My Speech to Parliament on Australian National Flag Day




Tuesday 6 September 2022

Saturday 3 September was an important day for the people of Australia and my electorate of Canning.

We celebrated National Flag Day, honouring the 121st anniversary of the day our flag was first flown. National Flag Day has a special significance for the people in my district: Annie Dorrington, one of the winners of Prime Minister Edmund Barton's flag competition, was a long-time resident of Serpentine, right in the heart of Canning.

Since that day in September 1901, this national flag alone has symbolised our national character. It has been raised by Australian troops over battlefields for well over a century. It's the flag that flew over HMAS Sydney after her 1914 victory over the German warship SMS Emden. It was flown by diggers at Gallipoli and was raised at Pozieres. There was only one Australian national flag raised at Kokoda after it was recaptured. Only one flag was hand-stitched in Changi prison and kept hidden from the Japanese by Captain Strawbridge MBE in a calico bag inside his pillow. That flag was a symbol of hope for Australian prisoners of war and was raised over the gates of the camp when it was liberated in 1945. Australian Defence Force personnel have proudly worn it on operations over the last 20 years. One of my SAS patrol commanders, Adam, carried our flag beneath his body armour on every combat mission that the Australian government deployed him on. It was a reminder to him of whom he was serving: the Australian people, our values and our interests.

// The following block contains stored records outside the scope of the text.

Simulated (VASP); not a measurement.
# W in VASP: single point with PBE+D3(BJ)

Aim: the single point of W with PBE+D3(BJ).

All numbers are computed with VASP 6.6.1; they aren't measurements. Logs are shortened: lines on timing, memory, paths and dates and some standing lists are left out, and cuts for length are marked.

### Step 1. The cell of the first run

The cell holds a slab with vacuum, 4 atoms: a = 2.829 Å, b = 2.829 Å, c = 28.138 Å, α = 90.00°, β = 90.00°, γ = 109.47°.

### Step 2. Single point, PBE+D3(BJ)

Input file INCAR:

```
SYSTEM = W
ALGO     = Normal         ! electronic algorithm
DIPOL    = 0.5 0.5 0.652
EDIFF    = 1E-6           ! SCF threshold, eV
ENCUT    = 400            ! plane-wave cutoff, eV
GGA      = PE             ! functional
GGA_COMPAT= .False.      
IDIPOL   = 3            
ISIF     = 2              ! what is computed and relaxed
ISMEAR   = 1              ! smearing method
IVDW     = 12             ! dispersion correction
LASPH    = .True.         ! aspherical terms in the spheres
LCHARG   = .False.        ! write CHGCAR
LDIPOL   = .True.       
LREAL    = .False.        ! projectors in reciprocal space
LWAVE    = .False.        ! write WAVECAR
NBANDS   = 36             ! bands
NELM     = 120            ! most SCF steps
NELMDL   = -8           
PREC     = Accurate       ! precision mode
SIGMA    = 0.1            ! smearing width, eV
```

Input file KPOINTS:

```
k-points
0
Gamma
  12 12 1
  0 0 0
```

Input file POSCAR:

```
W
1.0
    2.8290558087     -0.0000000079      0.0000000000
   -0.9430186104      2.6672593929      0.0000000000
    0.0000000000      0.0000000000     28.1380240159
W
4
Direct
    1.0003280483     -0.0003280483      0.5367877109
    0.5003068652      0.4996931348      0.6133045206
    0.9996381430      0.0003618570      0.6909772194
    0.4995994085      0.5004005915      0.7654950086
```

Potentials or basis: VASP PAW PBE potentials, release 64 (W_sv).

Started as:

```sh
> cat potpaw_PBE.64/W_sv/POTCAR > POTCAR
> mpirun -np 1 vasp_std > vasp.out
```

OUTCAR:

I'm proud of the Australian flag and what it represents. It's the only flag that I wore on my left shoulder in the Australian Defence Force, it's the only flag I was prepared to fight and die for on operations, and it's the only flag that I serve as a Commonwealth parliamentarian. For new Australians, it's the flag they have chosen to stand under. Many migrants have fled war-torn, impoverished countries to seek a better life here in Australia. Just look at the pride with which the member for Fowler wore the flag yesterday. She can attest to the fact that the flag binds new Australians to the rest of us. It's a symbol of aspiration and unity that has flown now for more than a century—but not for some members of Labor, the Greens and the teals.

The Greens are, of course, ashamed of our national flag. The member for Melbourne hides it in his press conferences. Labor and the teals are confused, posting on social media images of the Aboriginal and Torres Strait Islander flags on our national flag day. The member for Kooyong even claimed we have three national flags. I have no issue with those flags. They are proud symbols full of meaning for our Indigenous Australians. But they are not our national flag.

And so I hope the Australian national flag makes us all feel a sense of gratitude for this country and a responsibility to preserve it. That's why I serve in parliament and why we must work together under one flag to defend the things that we love.